For the labor rights and all human rights of the maquiladora workers
LOSING THE WHOLE WORLD AND FINDING EACH OTHER
LA VOZ DE LA ESPERANZA
By Judith Rosenberg
The day after the elections and the Republicans’ victorious sweep, I went into work and encountered in the break room a colleague in despair. Eileen is a Yankee, as I am, and I enjoy her combination of book- and street-smarts and her life long interest in politics. Even so, we’re not on the same page. To feel so low, she had to have had a lot at stake in the national elections. My activism however distracts me from the elections and even from the administration’s insistence on war which, as I write, is not yet in full swing. I do keep an eye on the war and it does look dangerous. But I always remind myself that one purpose of the US war on the Iraqis is to distract us from the administration’s war on us. My commitment as an activist is to keep the war that rages at home in the forefront of my vision and work.

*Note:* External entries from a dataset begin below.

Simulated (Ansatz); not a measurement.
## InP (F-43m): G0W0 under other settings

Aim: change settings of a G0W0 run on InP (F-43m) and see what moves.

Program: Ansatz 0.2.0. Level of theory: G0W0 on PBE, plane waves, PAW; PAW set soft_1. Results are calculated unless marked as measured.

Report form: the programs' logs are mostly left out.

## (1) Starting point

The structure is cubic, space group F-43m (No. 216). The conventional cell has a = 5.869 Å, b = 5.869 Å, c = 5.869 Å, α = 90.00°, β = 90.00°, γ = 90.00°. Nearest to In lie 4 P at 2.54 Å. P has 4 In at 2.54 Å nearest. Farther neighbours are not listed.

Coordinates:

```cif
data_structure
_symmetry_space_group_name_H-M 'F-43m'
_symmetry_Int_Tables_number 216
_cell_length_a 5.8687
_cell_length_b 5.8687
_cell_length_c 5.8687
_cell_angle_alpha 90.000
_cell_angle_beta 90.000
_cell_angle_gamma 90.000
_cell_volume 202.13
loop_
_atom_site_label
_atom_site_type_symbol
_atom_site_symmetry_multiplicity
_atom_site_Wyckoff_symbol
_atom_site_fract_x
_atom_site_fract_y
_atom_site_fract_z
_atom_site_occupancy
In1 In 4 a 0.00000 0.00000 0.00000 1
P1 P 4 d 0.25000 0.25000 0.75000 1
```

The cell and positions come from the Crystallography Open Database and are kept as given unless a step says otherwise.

Since I came to Texas I have channeled my activism through Austin Tan Cerca de la Frontera (ATCF) which formed three years ago out of the realization that very near by, in Mexico, a social and economic system was proliferating based on ruthless economic and social oppression of working people; that U.S. corporations were perpetrators and beneficiaries; and that we don’t know nearly enough about it.
ATCF began taking delegations to border cities to find out about this system, the maquiladora system. We went to listen to the people who work inside the maquiladoras. Media and policy makers never do that. The workers’ voice is always the last voice heard. Austin Tan Cerca began working with a Mexican group called the Comité Fronterizo de Obrera/os (CFO), which organizes workers to advocate for themselves. The CFO is active in six border cities and centered in Piedras Negras, across from Eagle Pass, three and a half hours from Austin by car, closer to San Antonio. Through the CFO, we hear the workers' voice.
We found that because of our struggle for a human relationship between our U.S. and Mexican groups, our lives and identities were changing; our own voices were different and so was our the way we understood the world and our everyday lives. We have struggled to find how solidarity can work between us and find the forms of a relationship between people separated by many borders of inequality and many histories of exploitation and distrust.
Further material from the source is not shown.